British elections sees rise of nationalists in Northern Ireland and Scotland

On Friday, with Democratic Unionist Party deputy leader Nigel Dodds losing his seat in the British parliament has increases the likelihood of Northern Ireland electing more Irish nationalists than pro-British unionists for the first time since 1921.

As a result, this could lead to amplifying calls from nationalists for a vote for Northern Ireland’s independence from the rest of the United Kingdom, even as British Prime Minister Boris Johnson is set for a resounding victory.

With 12 of the 18 seats declared, although the DUP is set to be the biggest party it is likely to hold fewer seats than the pro-Irish Sinn Fein and SDLP. The cross-community Alliance Party also took one seat, adding to the majority of anti-Brexit Mps.

Earlier during Brexit negotiations, Dodds had played the powerful role of a broker when the DUP propped up the minority Conservative Party government after the last election. His party had earlier stated, they felt betrayed by the deal Johnson had struck with Brussel to leave the European Union.

Dodds was defeated by John Finucane, the son of one of a high-profile victim of the sectarian violence which was largely ended by the 1998 peace deal. Finucane is the first Sinn Fein MP returned in the historically pro-British constituency of North Belfast.

Finucane win was backed by a pact between Sinn Fein and the SDLP – both of whom are in favor of Britain staying within the European Union. Both parties agreed not to compete in some areas in order to avoid splitting the remain vote. Northern Ireland voted 56% to 44% to remain with the EU.

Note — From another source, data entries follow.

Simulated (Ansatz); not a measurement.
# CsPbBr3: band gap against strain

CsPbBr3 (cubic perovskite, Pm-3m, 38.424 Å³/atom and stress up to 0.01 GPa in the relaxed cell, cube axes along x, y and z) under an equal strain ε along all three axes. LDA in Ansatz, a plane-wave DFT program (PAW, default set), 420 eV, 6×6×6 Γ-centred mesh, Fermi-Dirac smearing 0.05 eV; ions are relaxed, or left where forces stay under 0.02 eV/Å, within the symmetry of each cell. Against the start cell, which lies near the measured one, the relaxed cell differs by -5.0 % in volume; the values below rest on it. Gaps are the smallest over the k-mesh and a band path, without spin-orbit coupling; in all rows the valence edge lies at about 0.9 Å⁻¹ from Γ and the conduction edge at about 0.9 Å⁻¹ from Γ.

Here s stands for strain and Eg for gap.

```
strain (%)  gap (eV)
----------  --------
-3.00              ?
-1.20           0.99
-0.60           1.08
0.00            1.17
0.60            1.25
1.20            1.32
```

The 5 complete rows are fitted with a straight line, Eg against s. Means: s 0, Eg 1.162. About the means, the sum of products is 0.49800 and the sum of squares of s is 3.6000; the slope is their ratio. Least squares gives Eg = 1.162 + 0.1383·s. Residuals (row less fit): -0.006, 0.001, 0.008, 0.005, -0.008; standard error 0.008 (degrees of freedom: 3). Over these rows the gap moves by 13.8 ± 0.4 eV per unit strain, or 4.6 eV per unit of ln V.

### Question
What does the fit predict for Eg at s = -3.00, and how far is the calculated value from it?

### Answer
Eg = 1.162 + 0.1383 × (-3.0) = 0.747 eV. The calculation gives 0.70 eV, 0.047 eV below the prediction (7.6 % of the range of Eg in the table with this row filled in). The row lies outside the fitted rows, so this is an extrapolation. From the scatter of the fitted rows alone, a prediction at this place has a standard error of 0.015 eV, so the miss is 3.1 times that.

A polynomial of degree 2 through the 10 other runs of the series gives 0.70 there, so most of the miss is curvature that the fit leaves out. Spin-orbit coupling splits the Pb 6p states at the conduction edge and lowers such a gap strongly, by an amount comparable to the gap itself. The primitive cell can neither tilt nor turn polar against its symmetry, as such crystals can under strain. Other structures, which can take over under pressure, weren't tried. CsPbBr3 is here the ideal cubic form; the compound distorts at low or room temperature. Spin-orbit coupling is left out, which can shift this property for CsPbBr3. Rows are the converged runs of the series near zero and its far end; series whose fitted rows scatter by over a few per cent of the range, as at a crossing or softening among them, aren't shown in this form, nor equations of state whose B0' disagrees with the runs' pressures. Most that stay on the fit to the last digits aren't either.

“North Belfast rejects Brexit. North Belfast wants to remain. North Belfast wants to keep its place in the EU,” said Finucane, who paid tribute to his father, Pat, who was shot dead in front of his family by pro-British loyalist militants in 1989.

The development comes as an exit poll showed the Scottish National Party, which incidentally is also opposed to Brexit, is set to win 55 of of the 59 seats in Scotland – which could trigger demands for a second vote on independence.